Using my macbook, my wireless internet speed averages at about 1/3 of what it is when I am connected via ethernet. The router is a netgear WGR614 V6. I have updated to the most recent firmware on the router. I have DSL. I am wondering why the wireless is so slow (and it is as slow right next to the router as it is few rooms away).

Short answer, 54Mbit isn't as fast as it sounds. If you have other people with wireless around you running on the same channel you will have some interference, also how many walls the signal has to go though. Since regular wire is 100Mbit, and 54Mbit is already half the speed of regular wired network. You are probably catching some interference along with the fact that 54Mbit really isn't as fast as everyone says it is.
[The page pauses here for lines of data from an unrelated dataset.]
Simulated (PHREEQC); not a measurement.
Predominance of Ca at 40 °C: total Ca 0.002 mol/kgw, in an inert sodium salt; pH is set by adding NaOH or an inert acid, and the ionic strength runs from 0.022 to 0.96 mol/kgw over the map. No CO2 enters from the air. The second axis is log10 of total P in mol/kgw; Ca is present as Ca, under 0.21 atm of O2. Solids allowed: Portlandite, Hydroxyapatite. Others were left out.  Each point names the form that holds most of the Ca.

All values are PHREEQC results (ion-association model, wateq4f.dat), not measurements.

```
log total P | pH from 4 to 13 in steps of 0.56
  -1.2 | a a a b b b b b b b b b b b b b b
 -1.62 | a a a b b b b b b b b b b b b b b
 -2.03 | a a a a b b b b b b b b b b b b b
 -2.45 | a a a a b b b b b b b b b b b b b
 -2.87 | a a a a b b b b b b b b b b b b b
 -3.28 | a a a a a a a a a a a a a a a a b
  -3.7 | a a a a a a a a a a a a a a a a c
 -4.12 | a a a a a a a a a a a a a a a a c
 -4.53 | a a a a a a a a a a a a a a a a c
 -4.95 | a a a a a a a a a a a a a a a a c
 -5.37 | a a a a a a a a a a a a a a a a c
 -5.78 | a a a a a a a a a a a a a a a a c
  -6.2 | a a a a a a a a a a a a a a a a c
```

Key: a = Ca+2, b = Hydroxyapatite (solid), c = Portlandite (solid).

Long answer here with more info.
http://www.oreillynet.com/pub/a/wireless/2003/08/08/wireless_throughput.html
 
Thats simply the way wireless is. Aside for 802.11 N, no wireless is capable of attaining the same speed as a wired connection to a router or modem. My wired desktop can easily beat 15000 kb/s downstream. My laptop using wireless, however, barely breaches 3000 kb/s downstream.
 
This is also only true of the wireless internet--I can use just the network at full speed (transferring files between computers)
 
I just found something that increased the wireless speed to nearly the full speed of the internet connection. I reconnected my DSL modem to my old netgear wired router, and connected the wireless router to the wired router. Now the connection is nearly full speed.